Day #1 of Nevada Day...

I have mentioned before how much we enjoy firsts. Today was a pretty delightful one- Day #1 of Nevada Day in Carson City. It is Nevada's Heritage Celebration, a gathering of community spirit on the last week of October to salute the state's past and look ahead to its future.
A perfect introduction was the Carson City Historical East-Side Tour, led by Bernie Allen and Eileen Cohen of the Preservation Coalition. A large group of us gathered at the Capitol (1870) for a two mile walking explore of the unique, historical and unknown to us- east side.

We meandered through turn of the century neighborhoods. I was intrigued by the 'what use to be' sites. This is the location of the Nevada Orphans' Home (1870). In 1903, the first building gave way to a larger one, constructed of sandstone from the state prison quarry. The stone building was replaced in 1963, in accordance with the modern concept of family groups, by numerous cottages.
The Virginia and Truckee Railroad began operations in 1869 and three short years later business was booming, with more locomotives and rolling stock, making a new shop building necessary. The railroad decided to relocate the new shops to Carson City and by 1874 it was in full operation. The V&T shops were impressive. There were 11 full-size bays and so much work that it was the largest employer in the city.

After over eighty years of continuous operation, the massive shop building was finally closed in 1950 and razed in 1991, to the chagrin of those old timers on our tour.
Our tour guide, Bernie Allen, who will be next year's Nevada Day Parade Grand Marshal, was a wealth of knowledge and a really neat guy. A local since 1941, Bernie knew so much history and even took us by his interesting childhood home.
All of Nevada's museums are free today and tomorrow so we decided to celebrate Nevada’s natural and cultural heritage at the Nevada State Museum, which incorporates the historic Carson City Mint building. Twenty-one galleries of engaging and unique exhibits showcasing diverse collections tell the fascinating Silver State story.
This happy neon guy is a reminder that gambling is part of the history. I always like his "howdy".
No trip into history is complete without a cemetery explore. Lone Mountain Cemetery did not disappoint. Encompassing 40 acres, individuals buried elsewhere in the town's early burial grounds were relocated to here in the mid-1860s. The most famous for us was Hank Monk (1826-1883), the legendary stage driver. He is famous for the ride he gave to Horace Greeley, editor of the New York Tribune- Carson City to Placerville in 10 hours!

The most interesting was the tomb of P.H. Clayton (c. 1819-1874). This territorial-era attorney was involved in much of the early legislation that affected Nevada and was also a "notorious secessionist."

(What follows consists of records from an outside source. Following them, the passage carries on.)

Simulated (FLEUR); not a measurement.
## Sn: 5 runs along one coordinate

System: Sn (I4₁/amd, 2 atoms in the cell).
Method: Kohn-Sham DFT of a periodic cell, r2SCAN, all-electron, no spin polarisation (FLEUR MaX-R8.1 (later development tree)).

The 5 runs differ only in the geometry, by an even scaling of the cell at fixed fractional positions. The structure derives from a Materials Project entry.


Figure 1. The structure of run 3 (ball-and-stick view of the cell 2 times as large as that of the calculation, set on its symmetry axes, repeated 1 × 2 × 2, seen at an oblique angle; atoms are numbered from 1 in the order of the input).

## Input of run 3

Hearing about all the sandstone the prisoners quarried, we had to find this place and learn a little something about it. Nevada State Prison (NSP) was a penitentiary located in Carson City. The prison was in continuous operation since its establishment in 1862 until its closure in 2012... one of the oldest prisons that operated in the United States.
In the early 20th century, this prison became the sole designated facility for executions by the state of Nevada. It carried out the first death sentence by gas chamber in the United States with the execution of Gee Jon in 1924. It was closed for budgetary reasons yet it is still designated as the site of executions for the State.
Sadly, license plates are no longer made at this prison. Such intriguing history... all of it.
Last stop was the Nevada State Railroad Museum. This is a place we have always wanted to visit which preserves the railroad heritage of Nevada, including locomotives and cars of the famous Virginia & Truckee Railroad and other railroads of the Silver State. Many were bought from Hollywood studios, where they were made famous in movies and television shows. Among 65 locomotives and cars in the collection, 40 were built before 1900, and 31 pieces that operated on the V & T Railroad.

We enjoyed seeing the historic 1910 McKeen motorcar taking enthusiasts for a ride.
Okay, so our day was incredibly fun. Nevada Day is all about preserving the State's history through education and to remind the citizens how and when Nevada became a State. Interestingly this is the only state in the Nation that continues to celebrate its historical entry into the Union, making it quite a unique event (and a legal holiday). This was only Day #1. We can't wait to see what tomorrow holds.